Algorithm

Decision Tree Regressor

Description

A high-performance, recursive partitioning algorithm that constructs a regression tree by exhaustively searching for optimal splits. Unlike standard implementations, vectorForgeML's Decision Tree is built directly in C++ using raw pointers for graph construction, ensuring minimal memory overhead and cache-friendly traversal. It supports deep trees and handles continuous features with high precision. The model predicts the target value by traversing the tree from root to leaf, where each node represents a decision rule based on a single feature threshold.

$$ \min_{j,s} \left[ \sum_{x_i \in R_1(j,s)} (y_i - \bar{y}_{R_1})^2 + \sum_{x_i \in R_2(j,s)} (y_i - \bar{y}_{R_2})^2 \right] $$

Algorithm Workflow

START Initialize the tree building process with the full dataset (X, y) at the root node.
CHECK Verify if current depth < max_depth and if variance in target y> 0.
SEARCH Iterate through ALL features (j=1..p) and ALL unique thresholds to find the optimal split.
CRITERION Calculate the Cost Function (MSE Reduction) for every potential split: Cost = (n_L/n)*MSE_L + (n_R/n)*MSE_R.
SPLIT Partition the data into Left (L) and Right (R) subsets based on the best feature/threshold pair.
RECURSE Recursively call the build function on L and R subsets.
LEAF Create a leaf node if stopping criteria are met. Store the mean value $\bar{y}$ of the node's samples.
OPTIMIZE Use index-based views (no deep copies) to pass data subsets to child nodes.
END Return the root pointer of the constructed tree structure.

Implementation Details

Implemented in `DecisionTree.cpp`. Recursively partitions data.
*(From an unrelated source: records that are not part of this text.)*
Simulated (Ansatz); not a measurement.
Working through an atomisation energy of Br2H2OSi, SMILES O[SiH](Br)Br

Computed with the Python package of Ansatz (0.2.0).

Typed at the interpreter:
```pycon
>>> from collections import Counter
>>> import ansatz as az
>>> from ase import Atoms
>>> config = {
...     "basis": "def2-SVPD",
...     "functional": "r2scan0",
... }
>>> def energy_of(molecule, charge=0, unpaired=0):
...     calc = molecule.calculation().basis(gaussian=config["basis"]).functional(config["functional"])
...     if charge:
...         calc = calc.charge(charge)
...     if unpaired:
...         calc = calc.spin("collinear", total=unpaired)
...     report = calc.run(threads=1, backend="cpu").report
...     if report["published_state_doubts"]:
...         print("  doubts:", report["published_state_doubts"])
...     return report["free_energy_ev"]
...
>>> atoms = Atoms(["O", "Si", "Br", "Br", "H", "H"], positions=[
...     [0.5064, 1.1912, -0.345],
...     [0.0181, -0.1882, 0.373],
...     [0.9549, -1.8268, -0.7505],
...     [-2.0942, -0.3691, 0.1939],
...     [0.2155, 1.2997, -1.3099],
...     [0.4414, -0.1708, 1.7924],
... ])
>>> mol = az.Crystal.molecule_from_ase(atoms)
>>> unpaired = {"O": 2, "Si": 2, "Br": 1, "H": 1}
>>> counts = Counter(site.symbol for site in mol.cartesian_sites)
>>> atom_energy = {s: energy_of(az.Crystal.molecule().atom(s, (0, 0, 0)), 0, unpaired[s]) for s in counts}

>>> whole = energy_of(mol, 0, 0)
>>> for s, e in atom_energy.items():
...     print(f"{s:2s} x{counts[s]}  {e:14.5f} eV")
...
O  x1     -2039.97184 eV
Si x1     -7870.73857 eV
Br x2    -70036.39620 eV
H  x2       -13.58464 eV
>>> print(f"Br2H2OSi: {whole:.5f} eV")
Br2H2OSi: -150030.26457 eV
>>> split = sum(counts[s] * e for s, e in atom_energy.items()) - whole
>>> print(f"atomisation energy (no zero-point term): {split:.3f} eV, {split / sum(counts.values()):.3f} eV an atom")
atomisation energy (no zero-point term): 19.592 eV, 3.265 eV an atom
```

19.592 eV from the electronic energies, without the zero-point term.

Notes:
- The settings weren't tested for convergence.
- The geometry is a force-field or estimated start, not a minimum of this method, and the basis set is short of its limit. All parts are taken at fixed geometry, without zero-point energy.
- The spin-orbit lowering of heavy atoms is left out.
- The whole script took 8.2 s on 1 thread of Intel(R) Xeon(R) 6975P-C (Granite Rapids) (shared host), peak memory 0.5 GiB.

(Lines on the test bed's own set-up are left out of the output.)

Node* build(NumericMatrix X, NumericVector y, int depth,int maxd){
    // ... (find best split based on minimizing MSE) ...
    if(depth>=maxd || bf==-1){
        node->value=s/n; // Leaf node: store mean
        return node;
    }
    node->left=build(XL,yL,depth+1,maxd);
    node->right=build(XR,yR,depth+1,maxd);
    return node;
}

Complexity & Optimization

Time Complexity

Training: O(N * P * D). Prediction: O(D).

Space Complexity

O(Nodes).

Optimizations

Recursive implementation with index passing.

Limitations

Regression only.

Use Cases

Non-linear regression.